OREANDA-NEWS. November 11, 2009. According to Statistics Estonia, in October the price level lowered 0.1% month-on-month and 2.2% year-on-year. Inflation in Estonia is rather close to the Maastricht inflation criterion, reported the press-centre of Eesti Pank.

The short-term fluctuations in the monthly inflation rate over the past half a year have been mainly caused by energy-related goods and changes in taxation, but the general downward trend in prices has nevertheless continued. Thermal energy has gone up in price by a total of 10% over the past couple of months, although it is still more than a tenth cheaper compared to the start of the year.

The share of services in the declining price level will increase in near future. The data of the Estonian Institute of Economic Research show that about one in six trading-sector enterprises is expecting prices to fall in the next months, whereas in the services sector price drops are anticipated by just an average of one out of four companies.

The economic downturn has shown self-discipline needs to be tightened in the parts of the economy where the prices of goods need administrative approval. Expenditures have gone up in several fields of activity, whereas productivity indicators do not confirm this has been caused by increased efficiency. Expenditure growth has been offset by price hikes. For instance, the costs of housing-related services have grown by nearly a tenth year-on-year.
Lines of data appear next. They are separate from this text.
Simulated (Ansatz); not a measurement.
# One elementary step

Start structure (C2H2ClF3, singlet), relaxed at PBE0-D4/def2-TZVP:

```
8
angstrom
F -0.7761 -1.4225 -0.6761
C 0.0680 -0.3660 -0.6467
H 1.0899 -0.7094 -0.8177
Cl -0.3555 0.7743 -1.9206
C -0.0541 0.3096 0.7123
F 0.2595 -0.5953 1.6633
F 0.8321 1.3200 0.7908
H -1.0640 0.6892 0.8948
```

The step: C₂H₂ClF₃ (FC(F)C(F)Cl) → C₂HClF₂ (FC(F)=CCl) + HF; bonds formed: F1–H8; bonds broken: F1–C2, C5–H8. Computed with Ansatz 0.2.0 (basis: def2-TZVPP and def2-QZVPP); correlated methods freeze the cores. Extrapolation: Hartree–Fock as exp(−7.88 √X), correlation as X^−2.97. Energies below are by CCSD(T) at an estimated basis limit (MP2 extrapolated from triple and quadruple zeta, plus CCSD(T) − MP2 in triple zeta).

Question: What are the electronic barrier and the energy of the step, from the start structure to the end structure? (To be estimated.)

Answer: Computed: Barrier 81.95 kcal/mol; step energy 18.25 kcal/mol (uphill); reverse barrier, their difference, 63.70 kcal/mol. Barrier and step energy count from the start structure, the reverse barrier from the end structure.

As regards the euro area, preliminary estimates for October show the consumer basket was some 0.1% cheaper there year-on-year, and the risk of price rises in the external environment continues to be low. This is also confirmed by the decisions of major central banks to leave the monetary policy interest rates unchanged. Although global economic growth has resumed, risks to the outlook persist.

The majority of the decline is over for Estonia as well, but the country is still lacking economic potential to enter a new growth cycle. The amount of enterprises planning to cut jobs still exceeds the number of those intending to hire in the months to come. Labour market indicators show households continue to curb their consumption expenditure, which means demand pressures on prices remain weak.